If Willis' theory that much of the damage is from the water turns out to be correct, he said, "there's a lot higher potential for Greenland to melt more quickly than we thought." And that means seas rising faster and coastal communities being inundated more.
Greenland contains enough ice to make world sea levels rise by 20 feet if it were all to melt. In a single day this month, it lost a record 13.7 billion tons (12.5 billion metric tons) by one estimate.
"It's a little scary," Willis said as looked down on an area filled with more water than ice. "We're definitely watching the ice sheet disappear in front of us."
Climate change is eating away at Greenland's glaciers in two ways. The most obvious way is from the warm air above, which has been brutal this summer, with a European heat wave in July working like a hair dryer on the ice. The other way is from warm, salty water, some of it from North America's Gulf Stream, nibbling at coastal glaciers from below.
When University of Georgia ice scientist Tom Mote, who isn't part of this project, started studying Greenland's glaciers in the early 1990s, researchers really didn't think the water was a big factor.
Willis' project — called Oceans Melting Greenland, or OMG — is showing that it is. Now the question is how much and how fast.
What Willis is measuring is the water 660 feet (200 meters) or more below the surface, which is warmer and saltier than the stuff that touches the air. It's this deep water that does the major damage.
To measure this, NASA is spending five years crisscrossing the island in a tricked-out 77-year-old DC-3 built for World War II. Willis, project manager Ian McCubbin and mechanic Rich Gill drop long, cylindrical probes through a special tube in the floor of the plane, watching as the sensors parachute down and then dive into the chilly water.
McCubbin then waits for a tone on his computer that tells him the probe is underwater and measuring temperature and salinity. When all of the flight's five probes start signaling — with a sound McCubbin likens to "a fax machine or an AOL modem" — he and Willis high-five.
Meanwhile, pilots Andy Ferguson and Don Watrous bank the plane toward the blue-green spots, looking for the next target and pointing out stunning giant icebergs and signs of glacial retreat over the radio.
As the data is radioed back from one $2,000 probe now deep in the water near Kangerlussuaq in eastern Greenland, it initially looks like the temperature hasn't changed much over the last year or two, which could be good news. But that's just one data point. Each year for the past four years, NASA has been looking at all of Greenland, and the numbers overall haven't been quite as comforting.
If the water is playing a much bigger role than scientists thought, it could mean seas will be rising faster and higher than expected. That's because 90% of the heat energy from climate change goes into the oceans, Willis said. Warm water provides "a bigger bang for the buck" than air when it comes to melting ice, Willis said.
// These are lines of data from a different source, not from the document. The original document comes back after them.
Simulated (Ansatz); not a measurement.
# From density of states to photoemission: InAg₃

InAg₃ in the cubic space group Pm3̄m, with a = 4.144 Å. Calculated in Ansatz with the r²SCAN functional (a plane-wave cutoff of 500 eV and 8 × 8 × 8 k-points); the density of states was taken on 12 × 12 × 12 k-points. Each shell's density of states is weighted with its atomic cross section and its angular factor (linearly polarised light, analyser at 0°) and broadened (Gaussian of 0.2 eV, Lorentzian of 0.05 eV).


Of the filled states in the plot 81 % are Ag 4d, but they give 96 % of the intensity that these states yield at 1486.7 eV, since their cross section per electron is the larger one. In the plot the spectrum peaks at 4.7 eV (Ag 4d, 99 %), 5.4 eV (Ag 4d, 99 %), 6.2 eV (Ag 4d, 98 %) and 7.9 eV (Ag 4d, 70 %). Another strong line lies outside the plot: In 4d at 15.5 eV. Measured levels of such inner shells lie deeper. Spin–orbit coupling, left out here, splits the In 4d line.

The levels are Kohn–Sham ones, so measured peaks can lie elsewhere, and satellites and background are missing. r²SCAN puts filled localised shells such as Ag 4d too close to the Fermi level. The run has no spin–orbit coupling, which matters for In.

Just how crucial seawater is to melting was illustrated, somewhat paradoxically, by the Jakobshavn glacier, the fast-shrinking glacier on Greenland's more populated west coast. In recent years, it suddenly started to grow a bit, probably because of a cooling of waters as a result of a temporary shift in weather and water-current patterns, Willis said.
In general, oceans warm up much more slowly than the air, yet they stay warmer longer. The water weakens glaciers and causes icebergs to break loose. Those icebergs eventually melt, adding to the seas.
"Some of them are as big as a city," Willis said.
A 2019 study by Danish climate scientist Ruth Mottram looked at 28 glaciers in Greenland with long-term data. Nearly all are melting, with only one or two that could be considered somewhat stable.
"One glacier retreating looks like carelessness, but 28 retreating is the sign of something going on," Mottram told The Associated Press.
A 2017 study concluded that coastal glaciers and icecaps — what Willis is studying — reached a "tipping point" for ice loss in 1997 and since then have been rapidly deteriorating. A NASA satellite found that Greenland's ice sheet lost about 255 billion metric tons a year between 2003 and 2016, with the loss rate generally getting worse.
It will take centuries for all of Greenland's massive ice sheet to melt, but how fast is the key question. If warm water plays a bigger role than scientists suspect, by the year 2100, Greenland alone could cause 3 or 4 feet (more than 1 meter) of sea level rise, Willis said.
Other scientists, such as the University of Colorado's Ted Scambos, say Greenland's contribution to sea level rise by 2100 would probably be closer to 1 foot (30 centimeters).
That's a big spread.
"I tend toward the higher number, but I'm hoping for a lower number," said University of Maryland Baltimore County glaciologist Christopher Shuman, whose family owns property along the coast.